The Financial Times reported that G7 finance ministers plan
to discuss a possible release of petroleum from reserves,
helping temper some of the market moves. Brent crude was
last up 16% at $107.80 a barrel.
Traders were weighing the potential costs of government
support for energy bills after UK Prime Minister Sir Keir
Starmer said supporting people with the cost of living would be
at the top of his mind.
"A market theme for this week is set to be consideration of
the implications of potential fiscal interventions to manage the
impact of higher energy prices," said Sam Hill, head of market
insights at Lloyds Bank.
Hill and his colleagues said UK support for households
related to the Russia-Ukraine spike energy prices in 2022-2023
is estimated to have cost 52 billion pounds ($69 billion).
Sterling was little changed against the euro, which also
tumbled against the dollar as investors moved into a currency
seen as a safe haven thanks to its dominant role in global
finance.
The dollar has also benefited from the United States' status
as a leading oil and gas producer. By contrast, Britain and the
euro zone are heavily reliant on oil and gas imports.

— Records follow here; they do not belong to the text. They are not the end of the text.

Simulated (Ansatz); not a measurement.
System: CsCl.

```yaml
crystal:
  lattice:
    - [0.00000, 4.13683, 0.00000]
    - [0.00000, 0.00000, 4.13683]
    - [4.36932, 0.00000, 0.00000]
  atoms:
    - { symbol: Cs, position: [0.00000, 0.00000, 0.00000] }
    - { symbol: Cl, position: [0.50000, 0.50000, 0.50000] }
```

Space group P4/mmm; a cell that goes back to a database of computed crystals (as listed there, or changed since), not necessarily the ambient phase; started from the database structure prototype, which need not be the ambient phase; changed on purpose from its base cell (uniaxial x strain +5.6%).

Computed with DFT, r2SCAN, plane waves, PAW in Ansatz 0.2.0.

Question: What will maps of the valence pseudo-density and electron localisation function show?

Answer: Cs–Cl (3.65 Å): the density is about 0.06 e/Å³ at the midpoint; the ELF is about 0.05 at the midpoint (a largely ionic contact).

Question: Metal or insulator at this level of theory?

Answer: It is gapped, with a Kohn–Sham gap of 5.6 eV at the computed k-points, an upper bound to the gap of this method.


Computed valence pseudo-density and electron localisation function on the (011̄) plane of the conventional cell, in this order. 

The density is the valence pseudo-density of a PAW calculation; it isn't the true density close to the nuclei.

The euro was last flat against the pound at
86.63 pence.
British government bonds tumbled again on Monday with yields
on 10-year gilts surging more than 15 basis points
(bps) to their highest levels since September at 4.776%. Yields
rise as prices fall and vice versa.
Traders on Monday were pricing in a more than 50% chance the
Bank of England raises interest rates this year, a sharp
reversal from February when two cuts were priced in.
The FTSE 100 fell 1.5% in early trading,
outperforming broader European shares which were down 2% thanks
to the index's larger weighting of energy companies.